Nanda feels it is important to understand that the Multicultural Association of Pictou County is for everyone. “It’s not only Hindu’s that get together, it’s all the people from Syria, Muslims, and also local folks join us,” because it’s not only for international cultures but our own as well. Their celebrations of life and international holiday’s offers tremendous value with respect to understanding the world and its differences. “Everyone is okay to come, and enjoy the spicy food offered by the ever-growing potluck events,” she says
Like most people who move far from family there is a longing for parents, sibling and relatives that are far away. Nanda has made several trips home, too. This summer her sister was able to visit the county for the first time and Nanda continuously encourages her to move closer as she knows it would not be easy for her.

AJ now has his own business with a Department of National Defence contract out of Halifax, travelling back and forth through the week, and their son lives in Halifax but Pictou County is home. Nanda is impressed with the progress being made with respect to the availability of Indian food in the county and hopes the popularity will inspire someone to open an Indian-focused restaurant soon.
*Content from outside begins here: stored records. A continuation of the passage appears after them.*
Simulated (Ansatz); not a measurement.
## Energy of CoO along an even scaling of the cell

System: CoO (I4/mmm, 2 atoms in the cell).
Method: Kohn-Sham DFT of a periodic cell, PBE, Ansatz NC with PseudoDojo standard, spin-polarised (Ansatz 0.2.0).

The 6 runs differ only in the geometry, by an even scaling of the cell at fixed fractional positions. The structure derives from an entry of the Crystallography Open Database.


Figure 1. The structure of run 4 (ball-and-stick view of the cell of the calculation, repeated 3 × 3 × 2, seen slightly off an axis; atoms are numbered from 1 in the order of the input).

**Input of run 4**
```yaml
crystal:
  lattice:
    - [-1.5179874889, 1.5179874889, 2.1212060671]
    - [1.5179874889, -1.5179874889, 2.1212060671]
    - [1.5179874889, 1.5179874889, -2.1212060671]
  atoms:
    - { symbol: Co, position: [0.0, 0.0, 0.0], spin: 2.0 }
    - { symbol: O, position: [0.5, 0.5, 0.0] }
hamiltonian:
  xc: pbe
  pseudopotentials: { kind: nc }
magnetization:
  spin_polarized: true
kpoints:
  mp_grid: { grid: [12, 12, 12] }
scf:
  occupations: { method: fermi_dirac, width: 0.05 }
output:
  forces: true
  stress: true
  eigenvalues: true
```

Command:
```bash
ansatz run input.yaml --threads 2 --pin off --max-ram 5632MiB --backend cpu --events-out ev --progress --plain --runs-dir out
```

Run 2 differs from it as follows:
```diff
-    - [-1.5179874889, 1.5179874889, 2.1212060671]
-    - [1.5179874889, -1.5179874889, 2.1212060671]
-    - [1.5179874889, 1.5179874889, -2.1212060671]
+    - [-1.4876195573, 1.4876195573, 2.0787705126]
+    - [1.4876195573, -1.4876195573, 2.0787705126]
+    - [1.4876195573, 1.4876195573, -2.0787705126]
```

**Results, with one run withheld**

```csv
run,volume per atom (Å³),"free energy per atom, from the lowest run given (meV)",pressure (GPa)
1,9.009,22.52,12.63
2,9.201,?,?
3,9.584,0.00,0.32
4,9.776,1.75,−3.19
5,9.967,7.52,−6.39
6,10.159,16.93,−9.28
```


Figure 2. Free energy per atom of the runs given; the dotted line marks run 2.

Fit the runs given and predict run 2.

While Nanda enjoys flip flops, she hesitantly admits to enjoying the mix of seasons available in Canada. This is the first time in her life that she has been fortunate enough to live in her own home and have space of her own. “I don’t think you can own a beautiful home like this anywhere outside of Pictou County without paying a lot more money. So much light, it’s beautiful with so much light. This is like a dream place and that makes it home. This is home.”